We are running a e-Commerce system on AWS with average annual spending over 150K on infrastructure. After 1 full year on the production, we discovered there are a significant spending in inter-zone network transfer. The unexpected spending was discovered on AWS Cost Explorer during our annual cost review.
Although data transfer cost within the same zone is free , the data transfer cost across 2 different Availability Zones will cost $0.01/GB. In Cost Explorer, we recorded $1000/month spending on the inter-zone transfer. That is 80TB/month data equivalent data transfer across AZ.

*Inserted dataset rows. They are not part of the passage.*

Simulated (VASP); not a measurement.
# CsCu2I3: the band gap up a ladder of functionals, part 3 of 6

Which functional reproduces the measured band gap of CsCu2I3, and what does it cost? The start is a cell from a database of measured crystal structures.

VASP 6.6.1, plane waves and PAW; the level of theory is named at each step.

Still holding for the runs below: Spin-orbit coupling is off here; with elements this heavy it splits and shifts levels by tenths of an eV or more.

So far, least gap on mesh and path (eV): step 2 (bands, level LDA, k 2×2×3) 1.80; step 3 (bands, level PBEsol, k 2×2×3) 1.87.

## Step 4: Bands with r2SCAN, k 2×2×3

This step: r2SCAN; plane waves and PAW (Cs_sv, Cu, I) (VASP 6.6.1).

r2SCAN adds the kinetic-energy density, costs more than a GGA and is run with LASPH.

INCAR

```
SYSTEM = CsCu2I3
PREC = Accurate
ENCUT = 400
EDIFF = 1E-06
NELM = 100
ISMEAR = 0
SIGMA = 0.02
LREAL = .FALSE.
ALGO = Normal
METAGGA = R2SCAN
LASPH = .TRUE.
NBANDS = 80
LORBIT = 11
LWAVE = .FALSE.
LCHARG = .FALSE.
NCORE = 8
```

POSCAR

Our system consists of a web service, a cronjob, a MySQL RDS , a ElastiCache and ElasticSearch instance. The components are distributed in 3 Availability Zone within the same AWS Region. With AWS VPC Flow Logs, we could quickly find the IP address of service of the most bytes in and out of the VPC. And then we identified that data transfer was contributed by the READ command of the ElastiCache service from the application.
The architecture was a few EC2 instances distributed evenly across 3 AZ of the region to provide resilience to zone level failure. Application running in the EC2 will access the ElastiCache via the primary endpoint. As shown in the picture below. A replica was setup to fulfil the redundant requirement. But the replica was left idle most of the time when the system is running normally.
Besides, the extra incurred cost, there were also a big problem when the e-Commerce site reach the peak customer volume. The single primary Elasticache endpoint became the most significant delay component of the system. All the customers request timed out because of a huge queuing delay by establishing a connection with the primary endpoint.
Identified Problems
- Unreasonable inter-zone transfer cost, as high as $1000/month, causing by Redis READ command
- ElastiCache primary endpoint congestion
Solution
With some efforts to review the application, we found that the Redis library did support read write segregation. It just needed to have the correct settings. So we adjusted the application settings and added an extra ElastiCache read replica to ensure all AZ having an available Redis endpoint. The new architecture is show below.
- Adding extra read replica in AZ C, cost us $1590/year
- Application write to primary Redis endpoint and Read from the Redis endpoint in the same availability zone. The Redis endpoint may be a read replica or the primary node depending on the AZ.
The new design seemingly loses the redundant property comparing to the old design. Since there isn’t a back up for the read replica in the AZ, the replica simply become single point of failure for the application in the same zone. But we have the resilient requirement covered by employing a feature of Envoy proxy; load balancing priority-levels.
The Envoy proxy will health check 2 Redis endpoints, the Redis endpoint that locates with in the same zone and the Reader Endpoint of the ElastiCache instance. The same zone Redis endpoint will take priority when it success the health check and the Envoy service will fail over the application-elasticache connection to Reader Endpoint otherwise. More on Enovy proxy will be in another story.
Result
From AWS Cost explorer, the daily spending on “EC2: Data Transfer — Inter AZ” was down significantly from the first day we deployed the solution to the production. See the graph below, the cost was down from 25/day to around 3/day, almost 88% reduction. Overall, we spend 1590/year to save 800/month spending which is 80% cost reduction annually.
From our APM tool, the measured “response time median” has also 60% reduction.
Before
After
Conclusion
Redis as a NoSQL data storage does solve some of the unique use cases. To fully utilize its full potentials, it requires efforts from multiple parties, including application, the 3rd party libraries and the hosting platform. Unlike the traditional RDBMS that provides a rigid and solid performance model, user of the NoSQL system will need much more effort to optimize the integration between components. A seasoned architect in the team to provide guidance and coordination will bring sea change effects.